Abstract

A 2100-foot, 14-inch steam line was installed under a ship channel to provide steam to wells on an island location. Designed to operate at 600 F and 1600 PSIG, the line transports wet steam (80% quality) for steamflood injection. The insulated line was installed inside of two concentric casings to allow for 8 feet of thermal expansion and to facilitate installation. Although the design had to overcome uncommon problems, the solutions were based upon using common methods and materials.

Introduction

Tidelands Oil Production Company operates a steamflood project in the Tar Zone of Fault Block II-A in the Wilmington oil field, Los Angeles County, California (Fig. 1). The steamflood reserves are located within the Ports of Los Angeles and Long Beach and extend from the coastal mainland to Terminal Island.

Expansion of steamflood operations required extension of the main 14-inch steam transmission line across a ship channel to Terminal Island (Fig. 2). Steam is supplied from Harbor Cogeneration Plant on the mainland, so the source could not be relocated.
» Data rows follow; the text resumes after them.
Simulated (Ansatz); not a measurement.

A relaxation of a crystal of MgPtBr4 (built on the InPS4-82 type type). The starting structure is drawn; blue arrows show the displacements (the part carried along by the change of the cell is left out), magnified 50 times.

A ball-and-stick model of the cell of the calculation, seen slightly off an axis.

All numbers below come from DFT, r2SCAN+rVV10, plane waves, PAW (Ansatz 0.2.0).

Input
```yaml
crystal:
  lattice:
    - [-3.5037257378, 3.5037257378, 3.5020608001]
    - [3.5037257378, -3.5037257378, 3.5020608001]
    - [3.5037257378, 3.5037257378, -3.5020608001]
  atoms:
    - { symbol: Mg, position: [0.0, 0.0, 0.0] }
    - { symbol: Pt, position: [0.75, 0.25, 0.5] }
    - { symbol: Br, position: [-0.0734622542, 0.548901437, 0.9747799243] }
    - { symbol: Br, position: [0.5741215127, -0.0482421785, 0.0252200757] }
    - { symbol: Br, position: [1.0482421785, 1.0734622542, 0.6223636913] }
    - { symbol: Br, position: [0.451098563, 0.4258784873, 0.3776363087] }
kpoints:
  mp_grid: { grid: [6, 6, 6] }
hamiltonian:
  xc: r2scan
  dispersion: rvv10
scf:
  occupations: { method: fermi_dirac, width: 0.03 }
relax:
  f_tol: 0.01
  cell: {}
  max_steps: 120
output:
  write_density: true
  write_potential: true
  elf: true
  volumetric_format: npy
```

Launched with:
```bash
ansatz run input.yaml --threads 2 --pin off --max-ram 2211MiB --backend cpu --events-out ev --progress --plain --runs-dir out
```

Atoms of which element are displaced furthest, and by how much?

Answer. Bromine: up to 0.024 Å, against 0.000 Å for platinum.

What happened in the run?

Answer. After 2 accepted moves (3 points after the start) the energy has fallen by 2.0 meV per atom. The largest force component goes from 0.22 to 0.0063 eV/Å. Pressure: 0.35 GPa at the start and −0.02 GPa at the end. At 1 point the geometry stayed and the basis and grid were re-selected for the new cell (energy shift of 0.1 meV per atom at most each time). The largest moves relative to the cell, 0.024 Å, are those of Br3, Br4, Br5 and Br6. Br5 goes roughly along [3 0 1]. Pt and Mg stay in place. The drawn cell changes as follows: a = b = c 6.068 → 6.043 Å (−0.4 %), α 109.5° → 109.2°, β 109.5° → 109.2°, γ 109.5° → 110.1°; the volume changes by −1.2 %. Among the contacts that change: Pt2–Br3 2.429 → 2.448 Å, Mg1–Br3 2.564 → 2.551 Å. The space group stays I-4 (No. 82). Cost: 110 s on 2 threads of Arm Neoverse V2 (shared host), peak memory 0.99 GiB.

The channel crossing was accomplished using conventional directional drilling for pipeline installation to install a 30-inch welded steel casing. This provided a near-linear alignment and allowed the steam line to grow 8 feet longitudinally without overstress. The steam line was anchored to the end of the casing, and the casing was anchored naturally by the surrounding soil.

A 24-inch welded steel inner casing was slid over the insulated 14-inch steam line to form a single 2100-foot string, and the dual concentric string was pulled through the 30-inch casing. The inner casing provided secondary protection from groundwater and simplified the installation of the steam line under the channel.

The soil over the pipeline provided a thermal insulating layer up to 130 feet thick, which caused the casing and surrounding ground temperature to exceed 300 F. The high temperature raised issues regarding casing integrity and coating. The inaccessibility of supports and guides presented problems with assuring support integrity during installation and operation.

The final installation avoided the use of components which would fail under localized heating up to 600 F, and relied on a conservative design and the redundancy of an inner casing. The casings are uncoated, but cathodically protected to reduce corrosion. The steam line supports, clamped over ceramic spacers, were designed for steel on steel sliding surfaces. The anchor design is simple, using standard flange bolting and insulating material, but can accommodate much more than the anticipated loads. Expansion at the free end of the steam line is accommodated by piping flexibility with a single loop.

Engineering and Design

Type of Crossing. The casing for the steam line was installed by conventional directional drilling for pipeline installation, to a maximum depth of 150 feet below sea level. The crossing consisted of sloped straight segments on each side and a long arc (2500-foot radius) near the center. There are no bends in the casing and steam line from one side to the other, other than this long deflection. In heating up from 60 F to 600 F, the steam line freely expands 8 feet longitudinally in its 2100-foot crossing length. It is not possible to fully restrain the line during heat-up without exceeding the allowable stress limits, so the steam line was installed within a welded steel casing and is free to grow.

Initial analysis considered a single 30-inch diameter casing. The design evolved to include a 24-inch diameter inner casing and a 30-inch outer casing.

Steam Hydraulics. A simulation of the two phase steam flow was performed to assess slugging and liquid holdup in the channel crossing. The projected flow rate to the first two wells to be drilled on Terminal Island is 50,000 lb/hr, equivalent to 3,000 barrels per day of water. Liquid holdup is low in the downward sloping section, varying from 2% to 9%. Liquid holdup is higher in the upward sloping section, varying from 28% at lower flow rates to 9% at the full output of the cogeneration plant, 465,000 lb/hr. Slugging is not a problem, however, because the slug volumes are relatively small and the velocity is relatively low.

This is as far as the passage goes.